Adani Group’s ACC Cement reported a massive 68% YoY profit drop during the March quarter of FY26. The cement maker posted a consolidated net profit of Rs 238 crore in Q4 FY26. Its net profit in Q4 FY25 was at Rs 751 crore.
ACC Cement said that the cost pressures from fuel, diesel, packaging bag supply constraints, and rupee depreciation impacted this quarter, and the impact is expected to continue in H1 FY27.
While its profit slid sharply in the quarter, ACC Cement recorded an 18% YoY revenue jump during the same period. The company’s consolidated revenue from operations stood at Rs 7,124 crore in Q4 FY26, compared with Rs 6,039 crore in the corresponding quarter of the previous fiscal year.
ACC Cement Q4 margins under pressure
ACC Cement’s operating margins contracted to 8.8% in Q4 FY26 from 13.6% in the same quarter last year. The company said that amid the heightened cost, it is taking several steps across fuel and logistics to mitigate the impact.
“The Company is mitigating cost pressures through fuel mix optimisation, higher renewable energy adoption, improved logistics efficiencies, prioritization of higher‑margin markets, and long‑term raw material sourcing arrangements,”, ACC Cement said in a statement.

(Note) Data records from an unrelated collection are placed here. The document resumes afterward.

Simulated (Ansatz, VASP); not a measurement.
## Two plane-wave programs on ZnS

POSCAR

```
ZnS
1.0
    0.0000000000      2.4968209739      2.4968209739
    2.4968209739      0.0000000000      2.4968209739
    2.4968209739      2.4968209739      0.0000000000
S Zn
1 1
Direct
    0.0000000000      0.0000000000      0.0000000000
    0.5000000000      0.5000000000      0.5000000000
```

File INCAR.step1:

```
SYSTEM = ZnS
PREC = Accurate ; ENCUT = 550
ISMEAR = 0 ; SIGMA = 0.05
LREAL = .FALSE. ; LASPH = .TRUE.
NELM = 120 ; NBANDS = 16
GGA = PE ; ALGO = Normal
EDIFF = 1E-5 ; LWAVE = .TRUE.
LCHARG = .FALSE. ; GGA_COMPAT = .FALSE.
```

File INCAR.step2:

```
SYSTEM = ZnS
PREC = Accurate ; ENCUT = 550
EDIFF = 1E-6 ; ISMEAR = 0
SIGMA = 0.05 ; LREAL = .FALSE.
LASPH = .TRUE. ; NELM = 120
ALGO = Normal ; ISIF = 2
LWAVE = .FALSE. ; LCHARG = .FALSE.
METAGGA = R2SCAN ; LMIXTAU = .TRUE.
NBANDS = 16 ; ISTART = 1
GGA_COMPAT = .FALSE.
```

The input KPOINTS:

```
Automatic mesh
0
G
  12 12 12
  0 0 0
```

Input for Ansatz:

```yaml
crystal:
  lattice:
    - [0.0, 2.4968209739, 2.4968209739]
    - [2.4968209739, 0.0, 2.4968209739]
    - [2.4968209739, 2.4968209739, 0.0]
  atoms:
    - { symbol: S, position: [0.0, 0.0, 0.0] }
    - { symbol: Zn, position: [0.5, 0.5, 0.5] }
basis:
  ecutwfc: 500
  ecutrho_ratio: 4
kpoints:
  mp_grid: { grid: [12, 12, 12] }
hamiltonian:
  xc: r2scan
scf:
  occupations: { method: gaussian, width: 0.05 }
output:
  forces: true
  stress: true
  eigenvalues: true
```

ACC Cement dividend declared
ACC Cement’s board of directors has recommended a dividend of Rs 7.5 per equity share for FY26. The company has fixed June 12, 2026, as the record date for the purpose of determining the entitlement of the members to receive dividends.
“The said Dividend, if declared by the shareholders at the ensuing AGM, shall be paid on or after July 1, 2026”, the company said in an exchange disclosure.
ACC Q4 operations highlights
ACC Cement said it clocked its highest-ever quarterly sales in Q4. The company said it sales in the March quarter stood at 11.9 million tons, growing 8% YoY. It added that the capacity utilisation significantly improved by 9% QoQ to 80%.
Vinod Bahety, Whole-Time Director & CEO of ACC Cement, said that the company’s volume growth was driven by a higher share of trade and premium cement, continued momentum in ready-mix concrete, and improved utilisation of existing asset base.
“With a sustained emphasis on execution, cost discipline and premiumisation, we are positive for improved performance on the back of cost efficiency in the coming quarters”, Bahety added.